But on the special question of the War Orders, Nos. 2 and 3, the evidence of this letter is final and conclusive when taken in connection with the following passage from the Journal of the Joint Committee on the Conduct of the War:

"February 26, 1862.

"Pursuant to previous arrangement, the committee waited upon the President at eight o'clock on Tuesday evening, February 25. They made known to the President that, having examined many of the highest military officers of the army, their statements of the necessity of dividing the great army of the Potomac into corps d'armée had impressed the committee with the belief that it was essential that such a division of the army should be made-that it would be dangerous to move upon a formidable enemy with the present organization of the army. The application was enforced by many arguments drawn from the usages in France and every other military nation in Europe, and the fact that, so far as the committee could learn, all our military officers agreed that our army would not be efficient unless such an organization was had.

"The President observed that he had never considered the organization of the army into army corps so essential as the committee seemed to represent it to be; still he had long been in favor of such an organization. General McClellan, however, did not seem to think it so essential, though he had at times expressed himself as favorable to it.

"The committee informed the President that the secretary of war had authorized them to say to him that he deemed such an organization necessary."

From all which it appears that the armies of the United States in general, and the Army of the Potomac in particular, were commanded on the 8th day of March, 1862, by the following persons:

ABRAHAM LINCOLN, President;

EDWIN M. STANTON, Secretary of War;

BENJAMIN F. WADE,

ZACHARY CHANDLER,

} Senators;

and four members of the House of Representatives, making up, with these senators, a joint committee of Congress.

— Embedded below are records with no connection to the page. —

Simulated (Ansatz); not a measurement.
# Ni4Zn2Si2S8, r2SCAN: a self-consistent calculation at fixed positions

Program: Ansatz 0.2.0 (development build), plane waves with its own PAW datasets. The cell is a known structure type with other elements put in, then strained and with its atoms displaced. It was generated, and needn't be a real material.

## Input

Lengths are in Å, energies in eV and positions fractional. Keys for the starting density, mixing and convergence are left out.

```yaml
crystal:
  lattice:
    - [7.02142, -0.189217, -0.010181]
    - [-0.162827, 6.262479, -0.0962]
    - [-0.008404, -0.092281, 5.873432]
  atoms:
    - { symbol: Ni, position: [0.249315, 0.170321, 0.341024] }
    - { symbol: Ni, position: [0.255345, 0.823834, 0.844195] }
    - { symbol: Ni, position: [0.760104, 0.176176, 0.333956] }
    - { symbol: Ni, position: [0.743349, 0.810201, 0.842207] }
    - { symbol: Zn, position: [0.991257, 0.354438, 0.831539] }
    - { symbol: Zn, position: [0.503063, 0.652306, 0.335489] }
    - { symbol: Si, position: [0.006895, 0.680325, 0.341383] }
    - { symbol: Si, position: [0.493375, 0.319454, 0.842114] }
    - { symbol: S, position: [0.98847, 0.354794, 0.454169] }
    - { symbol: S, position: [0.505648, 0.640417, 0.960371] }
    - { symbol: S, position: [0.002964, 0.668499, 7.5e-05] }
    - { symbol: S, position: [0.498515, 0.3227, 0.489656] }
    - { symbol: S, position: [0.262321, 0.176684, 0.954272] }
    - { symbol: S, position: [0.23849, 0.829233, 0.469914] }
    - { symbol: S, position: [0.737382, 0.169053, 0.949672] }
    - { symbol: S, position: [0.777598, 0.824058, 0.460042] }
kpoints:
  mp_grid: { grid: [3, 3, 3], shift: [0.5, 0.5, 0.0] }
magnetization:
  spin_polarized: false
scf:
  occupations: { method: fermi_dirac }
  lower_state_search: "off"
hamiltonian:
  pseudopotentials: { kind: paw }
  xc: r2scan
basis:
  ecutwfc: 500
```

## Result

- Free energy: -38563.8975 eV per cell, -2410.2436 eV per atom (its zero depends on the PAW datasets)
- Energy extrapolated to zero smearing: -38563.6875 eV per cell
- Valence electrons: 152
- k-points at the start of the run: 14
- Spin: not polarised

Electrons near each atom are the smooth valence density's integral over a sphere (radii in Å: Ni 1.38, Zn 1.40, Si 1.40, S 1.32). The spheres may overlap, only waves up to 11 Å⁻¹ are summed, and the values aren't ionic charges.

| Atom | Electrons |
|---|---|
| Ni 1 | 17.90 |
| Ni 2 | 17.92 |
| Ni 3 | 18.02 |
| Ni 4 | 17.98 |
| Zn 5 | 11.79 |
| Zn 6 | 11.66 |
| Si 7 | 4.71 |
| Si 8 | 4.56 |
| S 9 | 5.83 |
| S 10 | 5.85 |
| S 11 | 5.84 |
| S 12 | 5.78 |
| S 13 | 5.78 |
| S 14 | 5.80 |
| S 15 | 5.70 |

It was under the auspices and the control of these six commanders-in-chief, assisted by an Aulic council of senators, representatives, and military men, quite indefinite as to numbers, that the active commander in the field of the Army of the Potomac, Major-General McClellan, set out upon his expedition for the capture of Richmond.

"If such a council presumes not only to say to a general-inchief that he is to march on Vienna or on Paris, but also how he is to manœuvre and handle his army, the unfortunate general will be infallibly beaten, and the whole responsibility of his reverses will rest on those who at two hundred leagues' distance from the enemy pretend to direct an army which it is quite difficult enough to direct when one is actually in the field."

* Jomini. Précis de l'Art de la Guerre, tome ii. p. 47.